The sales figure was made by Curt Anderson, who heads up finances for Microsoft Server & Tools business unit, in a Bloomberg report.

The gist, with my emphasis added:

“Microsoft’s $1 billion sales figure includes Azure, as well as software provided to partners to create related Windows cloud services, Anderson said in an interview. Azure customers use the services to run corporate programs, websites and applications from Microsoft’s data centers, rather than spending on their own servers, storage machines and workers to maintain them.”

Update:  Interestingly, in a response emailed Monday night, a Microsoft spokewoman said the $1 billion sales figure includes “Windows Azure and revenue from service providers such as Amazon, Rackspace and others. (Again, the emphasis is mine.) Since neither Microsoft nor Amazon has responded to a request for comment, let’s examine the possibilities. That phrase “software provided to partners” probably means Microsoft is lumping in sales of on-premises software. It could also include Office 365 sales. Office 365 provides functionality that used to be relegated to shrink-wrap software via a software-as-a-service model.

An executive with a company that works with both Amazon and Microsoft said the latter is moving personnel from Office to its SaaS platform. “It’s a great thing but it’s hardly net new revenue or anything like what Amazon is doing with IaaS,” he said. I have followed up with the spokeswoman to see if Office 365 is part of the overall sales number. Amazon had no comment.

Microsoft launched its Infrastructure-as-a-Service competitor to AWS two weeks ago. Up until now Azure was pretty much a platform-as-a-service game and thus not directly competitive with AWS. That’s all changing now, which is probably why Microsoft is beating the drum about Azure momentum.

It’s not surprising that vendors play games with their sales numbers. What would be a shocker is if Microsoft — or any big cloud services provider — explicitly broke out what those sales numbers really include. That includes Amazon, which buries its cloud services sales number in a broader category that includes promotional and marketing activities. For its most recent quarter, that group logged $750 million in sales.

AWS is the uncontested leader in public cloud infrastructure — by its own and everyone else’s account. It recently claimed that its S3 storage service is home to  2 trillion objects. Last July, Azure said it stores 4 trillion objects. And, given Microsoft’s investment in Azure, you’d be foolish to rule it out.

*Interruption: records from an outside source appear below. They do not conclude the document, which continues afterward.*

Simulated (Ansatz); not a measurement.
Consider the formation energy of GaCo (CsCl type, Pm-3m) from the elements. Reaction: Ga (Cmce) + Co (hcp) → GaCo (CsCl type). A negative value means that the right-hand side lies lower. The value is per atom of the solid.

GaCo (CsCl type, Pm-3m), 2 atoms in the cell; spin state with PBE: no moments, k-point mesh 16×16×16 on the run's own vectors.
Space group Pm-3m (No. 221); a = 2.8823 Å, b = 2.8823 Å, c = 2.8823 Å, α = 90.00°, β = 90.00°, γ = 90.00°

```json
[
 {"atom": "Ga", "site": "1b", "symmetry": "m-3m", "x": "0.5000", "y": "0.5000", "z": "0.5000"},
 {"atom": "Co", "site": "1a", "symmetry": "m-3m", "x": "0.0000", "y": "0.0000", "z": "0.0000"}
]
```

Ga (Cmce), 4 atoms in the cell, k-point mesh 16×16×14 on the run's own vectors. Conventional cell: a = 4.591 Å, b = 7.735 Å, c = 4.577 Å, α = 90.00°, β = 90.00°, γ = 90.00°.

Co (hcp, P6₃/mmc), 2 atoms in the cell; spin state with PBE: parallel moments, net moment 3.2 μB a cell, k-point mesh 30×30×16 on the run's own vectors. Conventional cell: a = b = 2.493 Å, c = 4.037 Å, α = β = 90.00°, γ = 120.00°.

Of course, another competitor, Google Compute Engine (GCE) looms. I’d expect Google to announce public availability of the service — introduced last June — at Google I/O next month.

To hear more about Microsoft’s cloud plans, be sure to check out GigaOM’s Structure Conference in June where Microsoft cloud chief Satya Nadella will speak.

This story was updated at 4:21 a.m. PST with Microsoft comment and Amazon’s non-comment.

10 Responses to “Say what? Microsoft Azure’s a $1 billion business?”

  1. Roger Jennings

    It’s possible that sales to Amazon, Rackspace and others are license fees for Windows Server and SQL Server that these IaaS providers remit to Microsoft for Windows instance charges. If so, it’s a stretch to call this “Windows Azure” revenue.

    Note that Windows Azure IaaS services have been in preview (beta) mode since June 7, 2012. They became generally available (i.e., were released for production use) on April 22, 2013.

  2. Roger Jennings

    I wonder if “software provided to partners” includes the erstwhile Windows Azure Platform Appliance (WAPA), which Fujitsu uses to provide cloud services in Japan. HP, Dell and others committed to the program when announced at the Microsoft Worldwide Partners Conference 2010, but didn’t follow through.

  3. I’m seeing in Fortune 1000 Microsoft “giving away” five and six figure Azure allowances with EA purchases, and SA entitlements that bundle 365 at ridiculous rates ($1-2 per mailbox). Their sales staff is offering pretty crazy incentives to try to get people to use it. They are giving away storsimple SAN’s as long as you use them for cloud vaulting/replication/retention.

    • Doubters are hilarious. FTA:

      “About 20 percent of companies tapping the cloud use Azure, compared with 71 percent usage for Amazon”
      – Based on that stat, MS $250M quarterly annual revenue makes sense considering Amazon is at $750M. Both the market shares and revenues differ by a similar factor. Azure is succeeding on some level, like it or not.

  4. Scary thought here: what if, strictly defined, the cloud concept isn’t actually highly profitable? If it were, why would the market leader bury its numbers under a broad heading? What if providers are heading over a precipice because Wall Street expects them to be competitive in a field in which fundamentally makes very little business sense for them?

  5. The Gnome

    We’re dipping our toes into Azure at the tune of $120k initially. (we already give tons more to 365) This is because Amazon dosen’t seem to want to work to get the enterprises business, and I suspect Google will want customers to come to them as well (just like they were when we considered them for gmail)

    P.S. we’re a Fortune 200 15 billion $ company. Guess Amazon and Google are too big for us.